Any failed tests must be investigated and corrected, and the cluster re-tested prior to operationalizing the cluster.

Lastly, the script will create an archive named storage-test-YYYYMMDDhhmmss.tgz and include the .summary file, as well as all .json and .txt files from the test run.

Workload Tests

Follow the instructions at https://github.com/brianfrankcooper/YCSB to download and build the latest version of YCSB on a utility node. The toolkit requires the installation of Maven and dependencies to build, so you may want to add a utility node to the cluster with Cloudera Manager, and plan to decommission the utility host at a later time.

HBase

The utility node should be configured as a HBase gateway so that it has the necessary files and configurations present.

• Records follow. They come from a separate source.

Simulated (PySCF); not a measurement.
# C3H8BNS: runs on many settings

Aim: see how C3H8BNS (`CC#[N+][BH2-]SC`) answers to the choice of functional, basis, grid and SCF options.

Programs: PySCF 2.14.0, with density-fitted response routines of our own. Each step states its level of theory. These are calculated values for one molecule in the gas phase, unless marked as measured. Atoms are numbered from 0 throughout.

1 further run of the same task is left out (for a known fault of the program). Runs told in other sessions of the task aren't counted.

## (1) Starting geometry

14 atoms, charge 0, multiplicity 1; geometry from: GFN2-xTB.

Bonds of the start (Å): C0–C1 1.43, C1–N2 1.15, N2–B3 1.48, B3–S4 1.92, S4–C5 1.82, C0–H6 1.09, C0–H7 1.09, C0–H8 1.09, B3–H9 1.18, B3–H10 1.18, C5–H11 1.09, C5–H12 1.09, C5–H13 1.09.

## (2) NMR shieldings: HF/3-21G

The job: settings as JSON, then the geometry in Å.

Per the YCSB guidance and HBASE-4163 you should create a pre-split table for testing purposes. The following script example is included as create-hbase-table-ycsb, but can be modified for tuning:

if [ -z "$1" ]; then
  echo "The first script argument must be the number of splits,
  #recommended to be 10 * number of regionservers"
  exit
fi

cat <<EOF | hbase shell -n
n_splits=$1 # HBase recommends (10 * number of regionservers)
create 'ycsbtable', 'family', {SPLITS => (1..n_splits).map {|i| "user#{1000+i*(9999-1000)/n_splits}"}}
EOF

After creating the table, you can script the running of all YCSB workloads on HBase with the run-all-hbase-workloads script. The script must be run from the YCSB directory only after the project has been properly built. The script takes a single argument, which must point to an HBASE configuration directory, such as /etc/hbase/conf.cloudera.CD-HBASE-* as found on a node configured as an HBase Gateway with Cloudera Manager.

if [ ! -d "$1" ]; then
  echo "The first script argument must be a directory containing HBase confguration files"; exit
fi

{
    for w in "workloada" "workloadb" "workloadc" "workloadd" "workloade" "workloadf"; do
      bin/ycsb load hbase20 -P workloads/$w -cp $1 -p table=ycsbtable -p columnfamily=family -p measurementtype=timeseries -p timeseries.granularity=20000 2>/dev/null;
      bin/ycsb run hbase20 -P workloads/$w -cp $1 -p table=ycsbtable -p columnfamily=family -p measurementtype=timeseries -p timeseries.granularity=20000 2>/dev/null;
    done
} | tee "hbase-ycsb-output.txt" | grep "Latency" | tee "hbase-ycsb-latency.txt"
maxlat=$( grep "MaxLatency(us)" "hbase-ycsb-latency.txt" | cut -d, -f3 | sort -nr | head -n1 )
if [ $maxlat -ge 200000 ]; then echo "FAIL[HBase_MaxLatency(${maxlat}us)>200000us]"; else echo "PASS[HBase_MaxLatency=${maxlat}us]"; fi | tee "hbase-ycsb.summary"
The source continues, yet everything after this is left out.